Back to the Future or Back to the Past?
by Mary Harrsch

Go to James Perley's article
Go to original draft of this article
Go to most recent draft of this article

I would like to thank James Perley for bringing his concerns about distance education—and, in particular, online education—to the attention of Technology Source readers. His comments remind us that the education community is comprised of many different voices, and that students benefit when those voices engage in constructive debate. In the spirit of such debate, I offer here a rebuttal to Mr. Perley's article. My hope is that both of our opinions will stimulate educators to take an active role in determining what educational venues will serve the students of the future. 

Faculty Control: The Real Issue is Faculty Competency

According to Mr. Perley, members of the AAUP believe that high-quality distance education courses "can be incorporated successfully into regular academic programs under the oversight of a college or university faculty." He emphasizes that faculty should maintain local control over individual curriculum elements.
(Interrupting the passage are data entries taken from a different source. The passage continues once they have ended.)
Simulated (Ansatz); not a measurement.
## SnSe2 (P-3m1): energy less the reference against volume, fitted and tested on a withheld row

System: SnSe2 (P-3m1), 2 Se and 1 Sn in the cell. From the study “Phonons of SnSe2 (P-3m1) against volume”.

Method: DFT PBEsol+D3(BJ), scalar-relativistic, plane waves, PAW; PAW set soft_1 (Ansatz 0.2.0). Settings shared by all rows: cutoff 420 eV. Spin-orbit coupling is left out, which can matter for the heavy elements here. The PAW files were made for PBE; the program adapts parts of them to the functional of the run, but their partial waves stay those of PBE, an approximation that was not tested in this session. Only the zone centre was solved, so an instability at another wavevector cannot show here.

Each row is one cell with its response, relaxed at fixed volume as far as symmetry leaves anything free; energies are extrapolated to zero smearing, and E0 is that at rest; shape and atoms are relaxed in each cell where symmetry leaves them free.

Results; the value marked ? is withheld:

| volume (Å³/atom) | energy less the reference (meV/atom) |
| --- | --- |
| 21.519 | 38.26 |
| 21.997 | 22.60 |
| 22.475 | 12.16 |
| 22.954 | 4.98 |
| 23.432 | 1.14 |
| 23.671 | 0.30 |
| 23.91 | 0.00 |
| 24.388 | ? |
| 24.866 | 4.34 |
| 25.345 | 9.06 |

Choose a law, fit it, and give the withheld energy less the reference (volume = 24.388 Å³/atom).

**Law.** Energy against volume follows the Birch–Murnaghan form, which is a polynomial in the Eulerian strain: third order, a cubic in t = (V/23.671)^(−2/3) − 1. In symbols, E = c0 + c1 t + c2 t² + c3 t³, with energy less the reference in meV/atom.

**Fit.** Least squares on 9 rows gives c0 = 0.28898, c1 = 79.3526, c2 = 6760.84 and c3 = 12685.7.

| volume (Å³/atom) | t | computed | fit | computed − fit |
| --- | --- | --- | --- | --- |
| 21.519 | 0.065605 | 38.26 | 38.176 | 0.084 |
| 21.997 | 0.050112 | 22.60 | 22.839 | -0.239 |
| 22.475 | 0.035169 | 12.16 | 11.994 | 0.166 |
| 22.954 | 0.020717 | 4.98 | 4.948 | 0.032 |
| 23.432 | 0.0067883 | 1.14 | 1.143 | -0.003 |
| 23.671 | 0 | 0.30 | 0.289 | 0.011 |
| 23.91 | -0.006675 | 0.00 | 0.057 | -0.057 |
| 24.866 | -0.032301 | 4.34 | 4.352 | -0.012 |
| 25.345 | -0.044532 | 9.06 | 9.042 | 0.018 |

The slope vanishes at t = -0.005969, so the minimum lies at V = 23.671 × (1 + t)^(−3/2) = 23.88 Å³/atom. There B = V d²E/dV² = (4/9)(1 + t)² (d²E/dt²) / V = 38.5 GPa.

Although this approach perpetuates the existing institutional structures of most universities, it does not ensure that students are exposed universally to key concepts. Faculty at higher education institutions in the United States are not required to obtain any form of teaching certification. In most cases, obtaining a Ph.D. is the only prerequisite for teaching. The Ph.D. indicates that the scholar has demonstrated his/her ability to understand specific concepts and to analyze empirical evidence; it does not, however, signify an ability to explain key concepts to a classroom of uninformed students or to integrate instructional design principles into course delivery or the development of course materials.

With the exception of Education majors, most new faculty have never studied the science of teaching and learning. This results in levels of quality which vary from faculty member to faculty member, since the ability to teach is dependent on each person's innate ability to communicate ideas, explain complex theories, assess student understanding, learn from actual classroom experiences, and apply past experience to future efforts. The pool of truly qualified individuals is diminished even further if technology skills—important elements of distance education—are considered.

The Viability of Academic Freedom in Virtual Environments

Mr. Perley points to the importance of academic freedom. He raises the specter of a slide toward mediocrity with the introduction of elements of homogeneity, and he warns that faculty may be shackled by the rigidity of a system that relies on course materials designed by content experts. Most faculty now rely on textbooks written by recognized content experts and support materials provided by the publishers. How is development of interactive media used in a distance education environment significantly different? The instructor’s role does not change; he/she still must ensure that students understand key concepts through discourse and evaluate student responses to the material presented. The forum simply changes from a physical classroom to a virtual discussion list.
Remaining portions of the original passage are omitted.